Upstream: The upstream stage of the production process involves searching for and extracting raw materials—it does not do anything with the material itself, such as processing the materials. In upstream, firms simply find and extract the raw material. Thus, any industry that relies on the extraction of raw materials commonly has an upstream stage in its production process. In a more general sense, upstream can also refer to any part of the production process relating to the extraction stages.

Downstream: The downstream stage in the production process involves processing the materials collected during the upstream stage into a finished product. It further includes the actual sale. End users will vary depending on the finished product. Regardless of the industry involved, the downstream process has direct contact with customers through the finished product.

Midstream: Several points in between the two points (the place where raw is extracted and till it reaches the final consumer as finished product) are taken as the midstream. It depends on the reference point as how many or which stage is considered as the midstream by an industry.

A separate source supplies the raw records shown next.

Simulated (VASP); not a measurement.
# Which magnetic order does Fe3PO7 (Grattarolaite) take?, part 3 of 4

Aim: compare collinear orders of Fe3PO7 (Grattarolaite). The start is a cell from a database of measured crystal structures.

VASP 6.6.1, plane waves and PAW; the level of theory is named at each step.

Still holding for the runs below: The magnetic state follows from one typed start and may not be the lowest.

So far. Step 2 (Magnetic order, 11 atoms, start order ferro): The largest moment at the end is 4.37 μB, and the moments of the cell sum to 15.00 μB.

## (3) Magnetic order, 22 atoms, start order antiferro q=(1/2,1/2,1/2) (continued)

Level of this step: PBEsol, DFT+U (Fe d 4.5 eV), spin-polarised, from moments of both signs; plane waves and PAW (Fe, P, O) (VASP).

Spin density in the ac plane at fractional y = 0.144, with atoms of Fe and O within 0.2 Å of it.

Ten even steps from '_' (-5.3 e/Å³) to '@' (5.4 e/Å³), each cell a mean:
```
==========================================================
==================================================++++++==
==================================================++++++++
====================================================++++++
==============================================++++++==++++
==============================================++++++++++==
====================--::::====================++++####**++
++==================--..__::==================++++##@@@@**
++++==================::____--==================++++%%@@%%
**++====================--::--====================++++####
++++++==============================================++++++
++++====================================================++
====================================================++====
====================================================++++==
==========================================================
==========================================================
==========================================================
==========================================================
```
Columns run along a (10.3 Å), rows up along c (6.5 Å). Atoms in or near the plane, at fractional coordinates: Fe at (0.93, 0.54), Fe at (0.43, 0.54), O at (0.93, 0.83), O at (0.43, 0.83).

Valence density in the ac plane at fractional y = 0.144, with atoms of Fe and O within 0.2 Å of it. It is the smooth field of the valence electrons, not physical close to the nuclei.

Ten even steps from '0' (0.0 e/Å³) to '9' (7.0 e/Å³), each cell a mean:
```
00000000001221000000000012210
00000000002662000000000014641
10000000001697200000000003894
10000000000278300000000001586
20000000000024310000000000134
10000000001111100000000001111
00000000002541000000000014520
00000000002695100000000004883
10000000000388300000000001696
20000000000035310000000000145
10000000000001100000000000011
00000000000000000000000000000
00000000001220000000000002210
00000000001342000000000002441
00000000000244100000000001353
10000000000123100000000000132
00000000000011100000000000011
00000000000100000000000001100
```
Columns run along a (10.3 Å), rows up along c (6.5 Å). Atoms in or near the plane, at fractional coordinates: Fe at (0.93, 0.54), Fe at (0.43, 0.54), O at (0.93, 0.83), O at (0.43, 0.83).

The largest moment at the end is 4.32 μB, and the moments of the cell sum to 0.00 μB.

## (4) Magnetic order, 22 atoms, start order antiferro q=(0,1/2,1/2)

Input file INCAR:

Whether an activity is upstream or downstream depends on the point of analysis in a supply chain. A manufacturer considers suppliers as upstream and customers as downstream. Within a manufacturer, control over activities in the supply chain is subject to a company’s management. Even so, a manufacturing activity that occurs prior to another is considered an upstream activity. Control over activities outside the company is subject to inter- company negotiations, cooperation and technology. The firms involved in the chain of upstream and downstream processes keep their eyes on several other dimensions, such as strategies, integration and improvement.

(i) It is important to understand the strategies of supply chain partners. A supplier may have a strategy to grow and begin to perform manufacturing functions infringing on other supply chain member’s markets. Understanding the incentives of suppliers, as well as customers, helps to plan for these types of changes. In order to remain a powerful player in a supply chain, a company can no longer afford to focus on its own business or those of its competitors, it must understand supply chain members business as if they were their own.

(ii) Integration of business processes throughout a supply chain depends on

cooperation of members. For example, a manufacturer who decides to sole-source a component with one supplier can control and integrate with the supplier to streamline business processes. Technology can be implemented to make business processes between companies easier to perform. For example, a supplier can change from requiring a purchase order for every delivery to having an open purchase order that simply keeps track of shipments based on material requirements plans from the manufacturing resource planning software of a manufacturer. This type of integration becomes less likely when suppliers serve many manufacturers.

(iii) Manufacturers in a supply chain make ‘make-or-buy’ decisions that affect the chain. They do this based on cost and scheduling improvements available. Manufacturers may also begin using distributors to capture additional markets or decide to concentrate on larger customers whom they can serve directly. All of these types of potential improvements depend on understanding the motivations and incentives of the companies in a supply chain.

Industries, to have a smooth and uniterrupted fuctioning, depend heavily on the upstream and downstream requirements. In the case of India , we find several bottlenecks in both the processes:

(i) In the case of the private sector, the downstream process seems better. But it is not so. Upto the level of ‘wholesale’ it is somewhat organised, but the retail trading is quite fragmented. India’s retail business remains least organised. Organised retail is yet to evolve in the country, thus, the levels of uncertainities, potential of market access, monitoring and regulation of retail market are too weak.

(ii) Upstream processes are also not up-to-the-mark. From the stage where the wholesale comes into picture, things look better. But outsourcing the raw from the local producers is an uphill task in the country. Due to this the upstream segment of the economy has remained too weak and frgamented.

(iii) The industrial and manufactured sectors have been managing their upstream and downstream requirements, but their heavy depenence on the unorganised sector is a challenging issue in front of India.

(iv) In the case of agricultural products, the situation is even worse. Agrimarkets of regulations by the APMCs did not allowed India to establish a common and single market. This has hampered not only the growth and business prospects, but it has also crippled the agricultural sector in a very serious way. It has taken the heaviest toll on the agriculture sector which still remains a non-remunerative profession.

(v) As India is to compete in the global market, it immediately needs to stregthen it upstream and downstream process. For this, India is advised to pick the best practices from around the world and integrate itself with the developed world with the better ways and the state-of-the-art tools and means.